FCA: Going for growth means taking risks
Ashley Alder, chair of the Financial Conduct Authority, says the financial services sector has long recognised that effective regulation can be a powerful enabler of growth. The question now is not should we embrace risk, but how much?
January is a time to reflect, re-balance and re-focus. And this year, the relationship between regulation and growth is front of mind at the Financial Conduct Authority.
The financial services sector clearly has a key role to play in creating prosperity, not only as the crown jewel of the UK economy, but in facilitating the supply and flow of capital that can help businesses across the UK thrive.
The Prime Minister has challenged regulators to do more to support the growth mission.
At the FCA we have long recognised effective regulation can be a powerful enabler of growth. Delivering on our primary objectives of protecting consumers, keeping markets clean and promoting competition all contribute to building trust and confidence in financial services which can in turn spur growth.
And we have already shown our determination to act decisively to deliver our secondary objective to facilitate competitiveness and support growth. For example, we have prioritised much needed reforms designed to free the flow of capital to growing businesses and to expand investment opportunities so people can make the most of their money. 2024 saw landmark listings reforms, shifts in prospectus rules and a new public offer regime, all designed to boost the UK’s attractiveness as a destination to list.
We are ready to go further
We are ready to go further and will put sustainable growth at the heart of our next five year strategy. We will unlock more capital investment and liquidity, accelerate digital innovation, reduce regulatory burdens, enable more businesses to start-up and grow, promote the UK internationally and provide greater certainty and predictability for firms to support business confidence.
This will require a bolder approach. We will have to make decisive trade-offs. And we will have to take greater risk. We have shown we are up for it, for example as we made it easier for businesses to raise capital on our public markets, we were clear that while it could mean higher returns for investors it came with a risk of more listed firms failing.
That same trade-off too is inherent in proposals we are considering to lessen friction in our system.
Removing the £100 contactless payment limit would make life easier for consumers and retailers. Smoother payments, could however, increase fraud.
Removing the £100 contactless payment limit would make life easier for consumers and retailers. Smoother payments, could however, increase fraud
The reforms made of the mortgage market in the wake of the financial crisis have had a transformative impact, and repossessions are thankfully low. But with our consumer duty setting a new standard, should we consider whether the rules could be revised to allow struggling first-time buyers to get on the property ladder – even if that results in more defaults down the line?
These are the types of choices we face. And we need both government and parliament to be behind us and for there to be a shared, consistent and enduring acceptance of our appetite for risk.

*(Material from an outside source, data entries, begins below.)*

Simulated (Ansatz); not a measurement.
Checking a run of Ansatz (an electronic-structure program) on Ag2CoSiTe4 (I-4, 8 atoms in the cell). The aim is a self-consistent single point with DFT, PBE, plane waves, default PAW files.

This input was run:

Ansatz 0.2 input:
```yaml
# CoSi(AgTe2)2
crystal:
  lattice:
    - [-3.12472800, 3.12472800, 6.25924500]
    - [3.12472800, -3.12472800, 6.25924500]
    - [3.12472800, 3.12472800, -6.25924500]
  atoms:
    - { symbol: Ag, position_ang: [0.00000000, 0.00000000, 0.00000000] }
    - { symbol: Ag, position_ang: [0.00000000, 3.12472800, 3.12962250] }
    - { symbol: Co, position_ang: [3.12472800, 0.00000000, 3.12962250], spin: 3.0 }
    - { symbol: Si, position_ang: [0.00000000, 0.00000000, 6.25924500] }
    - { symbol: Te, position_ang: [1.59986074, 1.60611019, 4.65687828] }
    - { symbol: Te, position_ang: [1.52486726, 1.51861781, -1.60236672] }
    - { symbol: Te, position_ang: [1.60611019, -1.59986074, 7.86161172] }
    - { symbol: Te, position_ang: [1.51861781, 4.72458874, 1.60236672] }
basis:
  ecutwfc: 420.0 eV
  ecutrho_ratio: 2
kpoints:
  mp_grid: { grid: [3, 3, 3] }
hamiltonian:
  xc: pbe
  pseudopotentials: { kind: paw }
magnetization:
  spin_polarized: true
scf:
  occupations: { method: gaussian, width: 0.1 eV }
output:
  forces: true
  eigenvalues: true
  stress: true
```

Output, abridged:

To go for growth, we – the regulator – need to prioritise our resources and assess whether what we ask for is proportionate. That means risk-based decisions about which cases to pursue, what intelligence we follow up, and how far. In making those risk-based choices, we won’t stop all harm, and some failures are likely.
To go for growth, then, the question we must ask is what is our collective tolerance for failure? Not, should we embrace risk, but how much?